Sunday, January 28, 2007


so i went to church today. There's a church here in Ashland called Simple Faith. I went there last year and i haven't been to church here since last year so i thought i'd go...

i never really realized how spoiled i was at morning star. Usually i'm pretty good with new things and new churches since i stopped going to MS a while ago. But there are little things that good ole' Morning Star pays attention to that other churches don't. For example, i am convinced through out my high school career at RIOT, there was some of the best worship i've ever experienced. Aside from song sets, how many songs, how long they went on and yadda yadda,it was the way they presented it all...All singers blended, all instruments blended, and Rocky knew when to belt the song out to the heavens and when to just let the congregations voices rule the auditorium. It could be considered some what of a a performance...but i believe it was davine intervention.

Simple Faith,(a really good church with a good message and comfortable atmosphere) doesn't really pay attention to those little details, like blending mikes, and instruments. I would have never thought that this would bother me or keep me from being able to worship, but, man...it was the most distracting thing in the world! The lead singers natural singing voice was very soft but clear. He didn't have vibrato he just sang, which i love. (the whole less is more saying.) Then there is the other guitar/singer who you can't even hear, then the female vocal that is completely over powering the singers and their instruments! Don't get me wrong, she had a beautiful voice, but it was too much.

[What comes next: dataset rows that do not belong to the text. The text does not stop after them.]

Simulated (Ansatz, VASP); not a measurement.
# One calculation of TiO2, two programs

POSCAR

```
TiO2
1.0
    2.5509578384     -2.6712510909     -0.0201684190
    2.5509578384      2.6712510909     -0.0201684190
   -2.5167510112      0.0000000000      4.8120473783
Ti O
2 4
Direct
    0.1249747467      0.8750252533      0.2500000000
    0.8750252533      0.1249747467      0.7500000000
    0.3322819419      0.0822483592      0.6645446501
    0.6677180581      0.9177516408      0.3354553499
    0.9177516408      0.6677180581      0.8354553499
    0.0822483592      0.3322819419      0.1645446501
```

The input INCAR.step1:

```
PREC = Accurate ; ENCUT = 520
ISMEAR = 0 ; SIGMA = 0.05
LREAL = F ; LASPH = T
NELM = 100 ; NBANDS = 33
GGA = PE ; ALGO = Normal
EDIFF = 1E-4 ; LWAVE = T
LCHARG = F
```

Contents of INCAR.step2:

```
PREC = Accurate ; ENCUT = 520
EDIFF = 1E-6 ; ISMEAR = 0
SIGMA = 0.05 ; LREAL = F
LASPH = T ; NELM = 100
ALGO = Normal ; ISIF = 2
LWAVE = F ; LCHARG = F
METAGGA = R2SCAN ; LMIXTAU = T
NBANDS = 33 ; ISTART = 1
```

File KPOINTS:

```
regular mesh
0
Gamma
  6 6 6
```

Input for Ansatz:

All the while, i'm sitting there wanting to worship through song because thats when i feel closest to God, and i find myself thinking..."who's running the sound here? why doesn't he lower the volume of her mike, and up the volume of his? there's a mandolin player? what? you can't even hear it! gosh...man i miss rocky. He should come down here and show these guys how to do it." Finally i tried to snap out of it and not let it affect me. I tried to focus on the words of the song and pray them because i wasn't able to sing them. It was hard. I didn't want to. I wanted to sing. And i couldn't.

All that to say. For as much stuff that i always hated at Morning Star, and as critical as i was of my home church. No church is perfect(a cliche if i've ever heard one) and Morning star is blessed with amazing musicians ranging from adults to youth. I know, that i could be gone for 10 years, but i can always come back to Morning Star and sing along to amazing songs, led by an amazing worship team.